When you solve an equation, the goal is to find the unknown numbers or variables present in the equation. In our original exercise, the equation is given as \(x + y = 5\). This tells us that the sum of \(x\) and \(y\) is 5. To solve such equations, we apply techniques that maintain equality by performing the same operation on both sides of the equation. This keeps the equation balanced just like a balanced weighing scale.
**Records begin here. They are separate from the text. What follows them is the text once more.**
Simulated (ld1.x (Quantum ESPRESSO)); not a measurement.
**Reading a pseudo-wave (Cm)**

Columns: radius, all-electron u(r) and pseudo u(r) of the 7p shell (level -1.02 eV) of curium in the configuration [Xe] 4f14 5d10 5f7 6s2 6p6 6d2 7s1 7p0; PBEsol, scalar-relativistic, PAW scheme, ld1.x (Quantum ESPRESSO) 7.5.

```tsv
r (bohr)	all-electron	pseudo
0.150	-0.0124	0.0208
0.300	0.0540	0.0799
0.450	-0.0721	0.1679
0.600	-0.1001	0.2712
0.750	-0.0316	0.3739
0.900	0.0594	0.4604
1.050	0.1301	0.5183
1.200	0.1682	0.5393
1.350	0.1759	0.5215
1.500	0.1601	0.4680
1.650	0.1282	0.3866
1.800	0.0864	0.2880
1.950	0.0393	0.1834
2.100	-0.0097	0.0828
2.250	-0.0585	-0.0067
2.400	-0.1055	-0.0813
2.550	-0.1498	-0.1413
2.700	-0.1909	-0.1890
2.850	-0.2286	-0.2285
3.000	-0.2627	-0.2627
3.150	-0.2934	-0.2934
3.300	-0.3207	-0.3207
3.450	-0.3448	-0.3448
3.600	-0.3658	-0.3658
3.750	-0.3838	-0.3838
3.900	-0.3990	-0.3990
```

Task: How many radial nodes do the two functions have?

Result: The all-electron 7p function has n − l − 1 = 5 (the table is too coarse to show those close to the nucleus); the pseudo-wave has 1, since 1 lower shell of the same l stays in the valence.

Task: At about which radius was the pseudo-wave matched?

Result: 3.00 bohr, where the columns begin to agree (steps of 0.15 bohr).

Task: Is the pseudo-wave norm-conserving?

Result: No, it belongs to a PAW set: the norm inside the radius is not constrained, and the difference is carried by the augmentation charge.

Let’s take our specific example. We substituted \(y\) with 2, transforming the equation into \(x + 2 = 5\). To solve for \(x\), we need to get \(x\) by itself on one side of the equation. This involves removing the 2 from the left side. We do this by subtracting 2 from both sides. Mathematically, this looks like:

• First, write the equation: \(x + 2 = 5\).
• Then subtract 2 from both sides to isolate \(x\): \(x + 2 - 2 = 5 - 2\).
• Simplify to find \(x = 3\).

These steps involve basic operations and logic to arrive at the value of \(x\). This same technique can be applied to all kinds of linear equations.

Variables are symbols like \(x\), \(y\), or \(z\) that represent unknown values. Substitution is a process where we replace a variable with a known value. This is particularly handy when solving equations because it allows us to simplify the problem.

In our example, we are given that \(y = 2\). This is a direct value that can substitute \(y\) in the equation \(x + y = 5\). Once we substitute \(2\) for \(y\), our equation turns into \(x + 2 = 5\).

• This substitution eliminates one variable, making the problem easier to solve.
• It reduces the equation to a simpler form, where only one variable remains unknown.

Substitution is a fundamental algebraic technique that helps to manage equations with multiple variables.

Basic algebra involves working with numerical and literal symbols to find unknown quantities. It is the foundation for higher math. Understanding concepts such as equations, variables, and operational rules is crucial for solving algebraic problems.

Consider an equation as a statement of balance. The left-hand side equals the right-hand side. When we have an unknown, our objective is to find its value by manipulation. This involves operations like addition, subtraction, multiplication, and division.

For example, in the equation \(x + y = 5\):

• \(x\) and \(y\) are variables representing unknown values.
• Addition is used to combine variables \((x + y)\).
• To solve, you may need to isolate one variable by using basic operations.

These basic concepts ensure that, with practice, anyone can solve simpler or more complex algebraic equations.